The news that University President Lawrence H. Summers is considering proposals to eliminate Harvard’s Center for International Development (CID) is cause for concern. The Center could not exist at a more crucial time—as the University becomes increasingly global, the problems of the developing world elicit more attention than ever before. More than 40 million people worldwide, a disproportionate number of whom live in poor countries, are afflicted with HIV/AIDS. Last month, the publication of the World Bank’s annual World Development Indicators revealed similarly upsetting statistics: despite unprecedented prosperity gains in the West, the number of people living on less than $1 a day in sub-Saharan Africa has more than doubled since 1981. The scale of the disparity is larger than most Americans can comprehend, and it will only widen if leaders do not take dramatic action. As one of the world’s foremost academic institutions, Harvard is uniquely poised to identify and train leaders with the capacity to effect this kind of change. The CID plays a pivotal role in this process; shutting it down would be detrimental not only to the Harvard community, but also to the larger world of sustainable development.
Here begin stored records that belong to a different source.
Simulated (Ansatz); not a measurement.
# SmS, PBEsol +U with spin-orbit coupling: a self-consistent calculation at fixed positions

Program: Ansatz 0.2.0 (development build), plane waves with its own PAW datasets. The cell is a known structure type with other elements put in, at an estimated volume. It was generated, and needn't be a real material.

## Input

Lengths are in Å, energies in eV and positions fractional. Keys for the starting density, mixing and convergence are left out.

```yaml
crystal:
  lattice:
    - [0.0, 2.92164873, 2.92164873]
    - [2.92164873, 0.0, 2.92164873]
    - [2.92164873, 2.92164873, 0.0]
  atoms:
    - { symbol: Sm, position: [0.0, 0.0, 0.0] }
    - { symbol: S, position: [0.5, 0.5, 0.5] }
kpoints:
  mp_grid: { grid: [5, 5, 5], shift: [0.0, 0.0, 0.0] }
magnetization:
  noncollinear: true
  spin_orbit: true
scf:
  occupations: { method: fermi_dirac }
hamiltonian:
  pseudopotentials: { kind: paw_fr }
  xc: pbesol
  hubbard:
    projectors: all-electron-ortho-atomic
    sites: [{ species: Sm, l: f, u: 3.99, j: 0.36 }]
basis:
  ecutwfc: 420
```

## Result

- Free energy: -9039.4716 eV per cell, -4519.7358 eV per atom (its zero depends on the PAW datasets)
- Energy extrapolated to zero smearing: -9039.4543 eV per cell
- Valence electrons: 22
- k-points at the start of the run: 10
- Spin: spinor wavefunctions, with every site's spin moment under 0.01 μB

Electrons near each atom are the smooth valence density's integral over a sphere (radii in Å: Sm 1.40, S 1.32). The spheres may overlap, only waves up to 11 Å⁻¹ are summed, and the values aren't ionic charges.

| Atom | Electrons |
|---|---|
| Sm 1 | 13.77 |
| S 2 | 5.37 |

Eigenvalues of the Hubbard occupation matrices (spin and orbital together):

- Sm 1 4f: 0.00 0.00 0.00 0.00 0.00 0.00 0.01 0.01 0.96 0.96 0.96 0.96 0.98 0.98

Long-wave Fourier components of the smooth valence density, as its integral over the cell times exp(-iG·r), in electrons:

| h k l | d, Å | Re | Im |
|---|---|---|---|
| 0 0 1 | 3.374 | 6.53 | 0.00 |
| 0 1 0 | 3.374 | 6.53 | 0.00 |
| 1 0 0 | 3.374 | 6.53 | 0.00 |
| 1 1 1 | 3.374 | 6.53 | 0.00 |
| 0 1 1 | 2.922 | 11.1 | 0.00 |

At such a critical juncture in their lives, undergraduates require an alternative to the more traditional careers offered in the corporate sector. The CID provides just that—last year alone, the Center disbursed over $16,000 in grants to undergraduates for summer research in developing countries. Since 2002, 30 students have participated in fully-funded internships as English instructors in Namibia, Costa Rica, China and Ecuador through the Center’s alliance with WorldTeach. Prominent policymakers and leaders of non-governmental organizations have attended CID dinners to speak to students about careers and issues related to development; last fall, this roster included the former Zambian ambassador to the United States and a representative from the non-profit group Students Partnership Worldwide. The staff provides financial and logistical support for the annual publication and distribution of the Guide to International Development, which helps students navigate the complex web of student groups, resources and professors that are dedicated to or share an interest in sustainable development initiatives. Finally, the Center selects and supports a network of over 40 student associates, committed to completing a development-related plans of study and honors theses.

Shutting down the Center would come at great cost to the student body—Harvard offers scant resources for the study of developing countries as it is. Outside the CID these are dispersed over dozens of departments and academic centers, such that students interested in majoring in the field must petition for a special concentration. Lacking the CID’s crucial cluster of resources, undergraduates would have virtually no incentive to study development. Summers has indicated that should he proceed with a shutdown, students would not lose these programs. Yet even assuming the ideal scenario—that all the CID’s tasks were to seamlessly transfer to other Harvard organizations—students would lose out. This scattered arrangement could never be an adequate substitute for a central body committed to development. Other groups have pre-existing mandates and priorities, and development issues may or may not fall within their purview. The newly-housed programs might easily disappear over time, subject to the same budget cuts and changes in administration that the CID now faces.

On a personal level, the CID exposed me to what I perceive as the biggest challenge to development: systematic violence. Two years ago, I traveled to Rwanda with five other undergraduates to observe an experiment in transitional justice in the aftermath of the country’s 1994 genocide. Some of us spent weeks monitoring proceedings in rural courts; others interviewed more than 40 survivors, prisoners and members of parliament about grassroots justice. It was an extraordinary opportunity for us to pursue serious field research in one of the world’s poorest nations, and to have our findings published in a leading journal. The CID was instrumental in demonstrating Harvard’s commitment to development studies through its exceptional faculty guidance and financial support for our project. I know our project was not unique; each year, tens of undergraduates are granted similar opportunities that often serve as the capstones of their college careers.

To me and countless others, the Center has a symbolic role: it is the home of a vibrant interdisciplinary community pursuing solutions to global challenges and encouraging students in their quest to do the same. Losing the CID would dismantle the University’s strongest pillar of research and innovation in the field of sustainable development, and deal a major blow to future undergraduates who aspire to affect positive change in the developing world.

Leila Chirayath ’04 is an special concentrator affiliated with Winthrop House. She is a former Center for International Development student associate and president of Bhumi, the Harvard International Development Group.